Multi-GPU NVLink Clusters in the Cloud: 8x H100 Nodes Compared
An intermediate guide to 8x H100 NVLink nodes in the cloud, covering NVSwitch topology, memory pooling, and what to check when comparing providers.
The 8x H100 node has become the default building block of serious AI training in the cloud. It is not just eight GPUs in a box. The defining feature is how those GPUs talk to each other. Inside a well-designed node, all eight cards connect through NVLink and NVSwitch, giving them high-bandwidth, low-latency communication that ordinary networking cannot match. That fabric is what makes large-scale training practical. This guide explains what an 8x H100 NVLink node really delivers and what to compare when shopping across cloud providers.
Why the interconnect, not the GPU, is the story
A single H100 is fast, but training a large model means splitting work across many GPUs and constantly exchanging gradients, activations, and parameters. The speed at which GPUs can share data often determines whether you get near-linear scaling or hit a wall. NVLink provides direct GPU-to-GPU links far faster than PCIe, and NVSwitch lets every GPU in the node reach every other GPU at full bandwidth. The result is that an 8x H100 NVLink node behaves much more like one large accelerator than like eight separate cards.
Inside the node: NVLink, NVSwitch, and memory pooling
Full mesh through NVSwitch
In a reference 8-GPU design, NVSwitch creates a non-blocking fabric so any GPU can communicate with any other at full NVLink bandwidth simultaneously. This matters for collective operations like all-reduce, which underpin distributed training. A node with full NVSwitch connectivity sustains those collectives far better than one where GPUs are only partially linked.
Effective memory pooling
Because the GPUs share a fast fabric, model and tensor parallel strategies can spread a single large model across all eight cards while treating their memory as a near-unified pool. This is how models too large for one GPU still train efficiently within a single node, avoiding the much slower hop to other nodes over the network.
When you outgrow one node
Eight H100s go a long way, but the largest jobs span many nodes. At that point the cross-node fabric matters as much as NVLink does inside the node. Providers connect nodes with high-bandwidth networking, typically InfiniBand or a comparable RDMA Ethernet fabric. The quality of that fabric, including bandwidth per GPU and topology, decides whether your job scales past one node gracefully. Within a node you lean on NVLink, between nodes you lean on the cluster network, and both must be strong for large training to scale.
What to compare across providers
Not all 8x H100 nodes are equal. When comparing offers, look past the GPU count and check the surrounding design.

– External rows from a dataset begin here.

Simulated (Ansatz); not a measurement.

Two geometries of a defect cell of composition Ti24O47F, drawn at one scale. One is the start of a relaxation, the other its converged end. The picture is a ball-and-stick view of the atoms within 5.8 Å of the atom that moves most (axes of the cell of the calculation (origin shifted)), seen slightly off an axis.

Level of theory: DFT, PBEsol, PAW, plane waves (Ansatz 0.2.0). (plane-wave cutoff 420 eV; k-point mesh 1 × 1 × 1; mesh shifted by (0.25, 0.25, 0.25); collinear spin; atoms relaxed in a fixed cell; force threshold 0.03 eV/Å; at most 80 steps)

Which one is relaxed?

- NVLink and NVSwitch topology: confirm full GPU-to-GPU connectivity, not a partial or PCIe-only arrangement.
- Inter-node fabric: ask about InfiniBand or RDMA Ethernet bandwidth per GPU if you plan to scale beyond one node.
- Host resources: CPU cores, system RAM, and local NVMe should be generous enough to feed eight GPUs without starving them.
- Storage throughput: training needs fast access to datasets and checkpoints; a slow shared filesystem bottlenecks the whole node.
- Placement and locality: for multi-node jobs, GPUs should sit close in the network to keep latency low.
| Layer | Technology | What it affects |
|---|---|---|
| Within node | NVLink + NVSwitch | GPU-to-GPU bandwidth, memory pooling |
| Across nodes | InfiniBand or RDMA Ethernet | Multi-node scaling efficiency |
| Host | CPU, RAM, NVMe | Data feeding and preprocessing |
| Storage | Shared high-throughput filesystem | Dataset and checkpoint speed |
How parallelism maps onto the node
To get value from eight tightly linked GPUs, your training has to use a parallelism strategy that matches the hardware. Three approaches commonly combine inside a single node:
- Data parallelism: each GPU holds a full copy of the model and processes a different slice of the batch, then synchronizes gradients through all-reduce over NVLink. Simple and effective when the model fits on one GPU.
- Tensor parallelism: a single layer's math is split across GPUs, which demands very high bandwidth between them. This is exactly where NVSwitch shines, since the GPUs exchange data constantly.
- Pipeline parallelism: different layers live on different GPUs, and activations flow between stages. This eases memory pressure but needs careful balancing to avoid idle bubbles.
Large-model training often blends all three. The reason the 8x H100 node is so effective is that its fabric makes tensor parallelism practical within the node, so you can keep the most bandwidth-hungry communication local and reserve the slower cross-node network for the parallelism dimensions that tolerate it.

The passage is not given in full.